The fiscal impact of Walker's plan comes from increases in employee pension and health insurance contributions. The net effect will be to reduce the take-home pay of Wisconsin teachers, social workers, and other public servants by an average of 8%. While the pay cut will certainly hurt thousands of working families, for many the real issue is the loss of collective bargaining rights.
Contrary to the claims of the bill's supporters, the Economic Policy Institute released a study on February 10 showing that, even when benefits are taken into account, Wisconsin state employees are paid less than their private sector counterparts. While public employees say they are willing to negotiate even further cuts, the governor's concern does not appear to be with fixing the deficit, but with using a questionable budget "crisis" to attack collective bargaining as a whole.
At a protest rally outside the Wisconsin State Capitol on February 15, high school science teacher Matt Tiller said, "We are reasonable people. We are willing to negotiate pension contributions. The real problem is that this bill destroys unions." Elementary school reading specialist Jennie Clement noted that union negotiations often focus "more on students than our families," and that teacher input can have a direct impact on quality of education.
At the February 15 rally, Nation contributor and Capitol Times associate editor John Nichols said, "When we attack the rights of public workers, we attack the rights of all workers," and private sector unions across the state have marched on the state capitol in protest. Former Solicitor Clauss believes the bill "is very likely a prelude to restricting unions in the private sector," and that employee contributions to pension plans could be mandated by law, without restricting labor rights.
"If this is just about money, why scrap the negotiated non-wage provisions that have been achieved through twenty years of bargaining, like the role of seniority, vacation time, or the option to work the night shift? This bill is a trojan horse to bust unions."

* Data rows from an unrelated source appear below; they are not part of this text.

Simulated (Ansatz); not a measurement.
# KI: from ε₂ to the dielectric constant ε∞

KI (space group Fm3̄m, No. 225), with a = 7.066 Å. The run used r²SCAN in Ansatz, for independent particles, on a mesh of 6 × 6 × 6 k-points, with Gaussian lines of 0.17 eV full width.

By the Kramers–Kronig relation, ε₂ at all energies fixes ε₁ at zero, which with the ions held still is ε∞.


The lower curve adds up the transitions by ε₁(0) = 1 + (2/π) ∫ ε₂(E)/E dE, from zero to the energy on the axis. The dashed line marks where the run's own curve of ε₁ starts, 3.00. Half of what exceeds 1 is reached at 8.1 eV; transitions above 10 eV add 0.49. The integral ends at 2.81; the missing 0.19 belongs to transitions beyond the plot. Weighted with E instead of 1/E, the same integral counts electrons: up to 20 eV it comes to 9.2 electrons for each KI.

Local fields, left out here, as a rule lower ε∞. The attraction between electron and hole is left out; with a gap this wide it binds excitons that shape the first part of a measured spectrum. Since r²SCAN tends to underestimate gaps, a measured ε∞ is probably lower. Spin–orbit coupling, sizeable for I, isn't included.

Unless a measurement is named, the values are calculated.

Notably exempt from the bill's dismantling of labor rights are police, sheriff and firefighters, but not corrections facility officers, capitol and university police, or airport firefighters. The governor claims the exemptions are necessary because a strike would risk public safety, but critics note that the sheriff, firefighters and police unions supported Walker in the 2010 campaign, where AFSCME and the state teacher's union did not. These exceptions not only suggest political favoritism, but create schizophrenic policy declarations where Wisconsin law recognizes the value of worker voice and workplace democracy, but only for those who supported the governor in elections.
If Walker's law really is a "trojan horse" that represents the first step towards limiting union rights in the private sector, it will certainly please the powerful business lobby Wisconsin Manufacturers and Commerce (WMC), who contributed nearly $1 million to Walker's campaign.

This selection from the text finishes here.